Touchscreens have something in common with Marmite: we either love them or hate them. Except it’s not all that clear whether anyone actually does love them. They seemed a good idea at the time, for decluttering instrument panels, but lots of drivers find them a dodgy distraction.

The latest idea to emerge for reducing the need to glance quite so intently at the icon you’re trying to poke is Predictive Touch, a new technology cooked up by Jaguar Land Rover’s Human Machine Interface Research Group and the University of Cambridge.

The system predicts what your finger is aiming for before it even touches the screen and makes the selection without the need for contact. Doing the job without the need to take such accurate aim could go a long way to reducing distraction, but how can it reliably know the driver’s choice and avoid making false selections?
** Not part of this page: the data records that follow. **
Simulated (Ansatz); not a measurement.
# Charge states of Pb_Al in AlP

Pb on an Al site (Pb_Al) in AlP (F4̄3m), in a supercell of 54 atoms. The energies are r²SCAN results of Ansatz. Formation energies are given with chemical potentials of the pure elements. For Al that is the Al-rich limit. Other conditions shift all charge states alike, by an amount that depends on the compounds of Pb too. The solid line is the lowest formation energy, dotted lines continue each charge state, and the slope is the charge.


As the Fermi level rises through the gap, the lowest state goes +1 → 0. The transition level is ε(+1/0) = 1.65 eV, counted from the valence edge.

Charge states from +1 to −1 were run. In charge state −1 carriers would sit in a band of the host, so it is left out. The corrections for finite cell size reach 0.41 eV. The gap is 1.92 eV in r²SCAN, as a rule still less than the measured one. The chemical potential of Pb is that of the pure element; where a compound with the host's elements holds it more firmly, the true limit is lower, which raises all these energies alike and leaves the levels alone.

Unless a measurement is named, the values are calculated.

As the driver or passenger moves to touch the screen, the system tracks the movement of their hand using a time of flight (ToF) camera to keep track of its position relative to the screen. The ToF camera uses the infrared light spectrum to track hand movement in 3D. The camera can be used solo or in conjunction with a vision-based system and works a bit like radar, by measuring the time it takes for the light it emits to bounce back from the subject – in this case, the hand.

So how does the system let the user know it’s about to make the right choice without causing more distraction? Theoretical analysis earmarked four suitable methods of preselecting items on the screen: highlighting, changing the size, glowing colour and haptics. The last method can include using ultrasound to create feel in a fingertip while it’s still in mid-air.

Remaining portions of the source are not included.